Design Philosophy
Sphere is designed as a “frameworkless framework” for Go services. The core idea is to keep the framework thin and make the integration points explicit.
Sphere does not try to replace the Go toolchain or mature ecosystem tools. It gives them a consistent project shape and a set of contracts so generated code, handwritten business logic, HTTP adapters, middleware, persistence, documentation, and deployment scripts can work together.
Goals
- Use Protobuf as the source of truth for service contracts.
- Generate repeatable transport and binding glue from those contracts.
- Keep business logic in ordinary Go packages.
- Make common infrastructure adapters available without forcing one vendor or library.

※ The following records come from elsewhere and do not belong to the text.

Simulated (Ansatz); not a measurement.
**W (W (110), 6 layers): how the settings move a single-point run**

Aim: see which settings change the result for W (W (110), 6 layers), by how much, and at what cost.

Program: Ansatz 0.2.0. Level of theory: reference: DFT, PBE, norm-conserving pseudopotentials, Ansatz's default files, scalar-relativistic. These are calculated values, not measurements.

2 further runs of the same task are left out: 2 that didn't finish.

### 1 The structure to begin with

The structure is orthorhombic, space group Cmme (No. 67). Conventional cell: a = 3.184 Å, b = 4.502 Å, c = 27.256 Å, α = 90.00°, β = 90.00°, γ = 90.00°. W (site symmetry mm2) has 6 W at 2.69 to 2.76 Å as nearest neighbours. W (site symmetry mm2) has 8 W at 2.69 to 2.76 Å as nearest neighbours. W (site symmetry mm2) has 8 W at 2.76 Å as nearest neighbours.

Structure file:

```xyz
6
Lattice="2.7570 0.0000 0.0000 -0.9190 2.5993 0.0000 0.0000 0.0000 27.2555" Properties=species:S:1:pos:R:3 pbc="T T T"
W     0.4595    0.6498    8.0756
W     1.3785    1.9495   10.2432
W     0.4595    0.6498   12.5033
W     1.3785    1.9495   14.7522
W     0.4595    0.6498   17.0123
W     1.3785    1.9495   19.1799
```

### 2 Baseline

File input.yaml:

- Keep generated projects understandable to Go developers who already know
go,make,buf, Docker, and their chosen libraries.
Non-Goals
Sphere is not intended to be a full-stack platform CLI.
It does not try to own:
- binary builds;
- test orchestration;
- deployment orchestration;
- database modeling for every database;
- Kubernetes resource management;
- observability backend selection;
- runtime service mesh behavior.
Those concerns should stay in focused tools and project templates. Sphere can provide examples, adapters, and conventions, but it should not hide the underlying tools.
Default, Not Mandatory
Official templates choose a default stack to make new projects immediately useful:
- Buf for Protobuf dependency and generation management;
- Gin-compatible HTTP handlers;
- Ent or Bun for persistence;
- Wire for dependency injection;
- Swagger/OpenAPI and TypeScript client generation;
- Makefile targets for local workflow.
These are defaults. They are not the framework boundary. A Sphere project should be able to replace the ORM, HTTP router, deployment flow, or generated-client pipeline without rewriting its core service contracts.
Where Sphere Adds Value
Sphere is valuable when it keeps integration boring:
- generated service interfaces are predictable;
- request binding metadata is explicit in proto files;
- errors are generated from typed proto enums;
- HTTP routers are reached through
httpxadapters; - infrastructure packages expose small interfaces and replaceable implementations;
- template Makefiles document the workflow instead of a hidden CLI doing everything.
This makes the project feel structured without making the runtime feel trapped inside a framework.